2. The Data Engineering Lifecycle - Learning Fundamentals of Data Engineering

2. The Data Engineering Lifecycle. 🐦

We can move beyond viewing data engineering as a specific collection of data technologies, which is a big trap. 😮

We can think with data engineering lifecycle. 💯

It shows the stages that turn raw data ingredients into a useful end product, ready for consumption by analysts, data scientists, ML engineers, and others.

Let's remember the figure for the lifecycle.

In the following chapters we'll dive deep for each of these stages, but let's learn the useful questions to ask about them first.

Arguably, the most impactful contribution we can make lies in the answers to these questions. Regardless of the company structure or the system we’re working on, asking the right questions about data generation, ingestion, storage, transformation, and serving allows us to identify opportunities for improvement and drive meaningful change.
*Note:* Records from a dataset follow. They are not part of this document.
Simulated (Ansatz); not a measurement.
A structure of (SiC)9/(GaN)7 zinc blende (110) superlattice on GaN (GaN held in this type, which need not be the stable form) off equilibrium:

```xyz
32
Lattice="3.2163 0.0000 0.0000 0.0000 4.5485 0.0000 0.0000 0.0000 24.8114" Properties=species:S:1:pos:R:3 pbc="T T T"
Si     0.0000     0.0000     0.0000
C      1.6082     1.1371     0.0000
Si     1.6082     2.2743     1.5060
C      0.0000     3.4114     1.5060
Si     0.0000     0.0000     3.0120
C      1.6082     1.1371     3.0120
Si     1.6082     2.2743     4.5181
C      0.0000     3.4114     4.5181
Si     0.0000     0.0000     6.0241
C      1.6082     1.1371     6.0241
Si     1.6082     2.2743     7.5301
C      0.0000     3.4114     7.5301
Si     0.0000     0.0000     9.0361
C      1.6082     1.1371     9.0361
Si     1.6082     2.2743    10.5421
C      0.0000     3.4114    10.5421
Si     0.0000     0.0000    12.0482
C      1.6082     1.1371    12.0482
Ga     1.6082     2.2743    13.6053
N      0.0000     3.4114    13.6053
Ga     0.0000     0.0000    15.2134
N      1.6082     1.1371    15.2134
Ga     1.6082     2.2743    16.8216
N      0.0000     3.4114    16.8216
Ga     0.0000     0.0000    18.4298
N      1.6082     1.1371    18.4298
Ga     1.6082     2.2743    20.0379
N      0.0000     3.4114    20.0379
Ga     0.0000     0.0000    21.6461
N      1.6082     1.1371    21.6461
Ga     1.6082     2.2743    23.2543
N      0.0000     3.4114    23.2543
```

Generation: Source Systems 🌊

A source system is where data originates in the data engineering process.

Examples of source systems include IoT devices, application message queues, or transactional databases.

Data engineers use data from these source systems but typically do not own or control them.

Therefore, it's important for data engineers to understand how these source systems operate, how they generate data, how frequently and quickly they produce data (frequency & velocity) and the different types of data they generate.

Here is a set of evaluation questions for Source Systems:

What are the essential characteristics of the data source? Is it an application? A swarm of IoT devices?
How is data persisted in the source system? Is data persisted long term, or is it temporary and quickly deleted?
At what rate is data generated? How many events per second? How many gigabytes per hour?
What level of consistency can data engineers expect from the output data? If you’re running data-quality checks against the output data, how often do data inconsistencies occur—nulls where they aren’t expected, lousy formatting, etc.?
How often do errors occur?
Will the data contain duplicates?
Will some data values arrive late, possibly much later than other messages produced simultaneously?
What is the schema of the ingested data? Does a join across several tables or even several systems needed to get a complete picture of the data?
If schema changes (say, a new column is added), how is this dealt with and communicated to downstream stakeholders?
How frequently should data be pulled from the source system? Will Ingestion be a thread for source system in terms of resource contention?
For stateful systems (e.g., a database tracking customer account information), is data provided as periodic snapshots or update events from change data capture (CDC)? What’s the logic for how changes are performed, and how are these tracked in the source database?
Who/what is the data provider that will transmit the data for downstream consumption?
Will reading from a data source impact its performance?
Does the source system have upstream data dependencies? What are the characteristics of these upstream systems?
Are data-quality checks in place to check for late or missing data?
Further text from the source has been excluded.